Start at the top. Work your way down. You’re never going to know what level you’re writing to if you don’t start at the top.
– Ian McHugh
^^That’s one of the best pieces of writing advice I’ve ever been given. Submit to the best markets first. Where do you want most to be published? Go there first. You just won’t know if your piece was good enough for them if you don’t send it.
Then there’s the frank and fearless feedback offered by the CSFG critiquing circles. I’ve had my work critiqued by almost everyone on the list of nominees above. In fact, these guys are basically my go-to peeps outside the organised critiquing circle, especially when a deadline is looming, or I just want to sit & talk through a piece and really hash out the issues. Pretty Jennie Greenteeth went through CSFG’s short story critiquing circle. I got some really useful feedback on it, including, from memory, advice on dealing with a continuity issue, comment on a difficult-to-pronounce name and warning flags on cliches. But a good critiquing partner will also tell you where you’re going right. We’re all suckers for metaphorical pats on the head in this business, but damn it feels good when someone whose work you admire says they like your story. (Thank you Dave Versace and Tim Napper in this case.)
Then there’s what happens after your story gets published (if your luck is in & you get that far.) Tim Napper, in particular, is fairly tireless in his commitment to spruiking stories by Australian authors that he rates well. He regularly posts about good Australian fiction he’s read and he put this great post up recently with his recommendations on Australian stories that came out in 2016 that are eligible for the Ditmar awards (these are Australia’s fan-voted genre awards, the Aurealis awards are the juried awards). Even if you’re not necessarily eligible to vote in the Ditmars, it is worth checking out his list, because he’s recommended some fantastic fiction. (If you are eligible, you should get your skates on and vote – noms close tonight, 19 March, 11.59pm AEDST: list of eligible works, online voting form.) Full disclosure: he’s recommended one of mine, Breathing (Aurealis #95). But I am far and away the junior partner on that list, so I have no hesitation in adding my voice to his exhortations to read the others’ work.
I’m far from the first to point out writing can be a lonely business. And trying to judge for yourself whether your piece of fiction needs more work or is ready to send out into the world is a tricksy business. Finding your writing community, the right writing community for you, is a gift of incalculable worth. And it can make bringing your stories out into the world just that little bit easier.
I know it’s a cliche to compare producing a novel to having a baby, but bear with me for a moment.
I am gearing up to start sending query letters out into the world for Novel Project #1. I’ve spent a lot of time researching how you’re supposed to go about this, finding likely agents and preparing my stuff.
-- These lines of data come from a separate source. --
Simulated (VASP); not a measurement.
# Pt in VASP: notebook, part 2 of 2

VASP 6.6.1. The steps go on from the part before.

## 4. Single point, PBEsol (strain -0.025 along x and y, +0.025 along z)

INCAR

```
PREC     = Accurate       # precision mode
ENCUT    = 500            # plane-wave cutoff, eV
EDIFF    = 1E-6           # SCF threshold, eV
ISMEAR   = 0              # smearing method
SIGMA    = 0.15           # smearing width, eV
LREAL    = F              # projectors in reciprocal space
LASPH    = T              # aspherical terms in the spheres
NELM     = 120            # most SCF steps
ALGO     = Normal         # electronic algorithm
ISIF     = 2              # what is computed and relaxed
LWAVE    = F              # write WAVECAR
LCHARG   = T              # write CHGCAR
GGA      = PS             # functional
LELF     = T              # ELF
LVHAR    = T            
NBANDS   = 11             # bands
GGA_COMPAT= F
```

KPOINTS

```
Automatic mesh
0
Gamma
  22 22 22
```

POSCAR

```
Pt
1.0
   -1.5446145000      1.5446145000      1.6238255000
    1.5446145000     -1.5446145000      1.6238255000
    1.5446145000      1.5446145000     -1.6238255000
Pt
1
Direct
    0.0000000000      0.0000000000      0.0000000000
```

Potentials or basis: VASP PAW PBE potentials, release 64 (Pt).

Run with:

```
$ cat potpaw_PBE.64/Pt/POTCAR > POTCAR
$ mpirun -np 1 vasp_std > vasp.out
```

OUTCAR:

As I was doing my last minute ‘am-I-really-ready-for-this’ checks this morning, I found this blog post from Erin Morgenstern (The Night Circus) and a whole new aspect of the novel-as-baby comparison occurred to me.
I’ve got two kids (they’re gorgeous, don’t get me started, we’ll be here forever.) I worked as a nanny for a couple of years in my 20s, for a number of different families with children aged from 3 months to 9 years old. So, even before I had my own, I was better prepared than most. I thought had a fair idea of what having my own kids would be like.
I had no idea. There’s no way you can. Every now and then you will find something that gives you a little window into what parenthood will actually be like. But nothing can really prepare you for the amount of work it takes, the impact on how you live your life, the sudden lack of control and complete inability to set your own timetable for anything. (There are, I should add, many indescribably wonderful things about parenthood, too.)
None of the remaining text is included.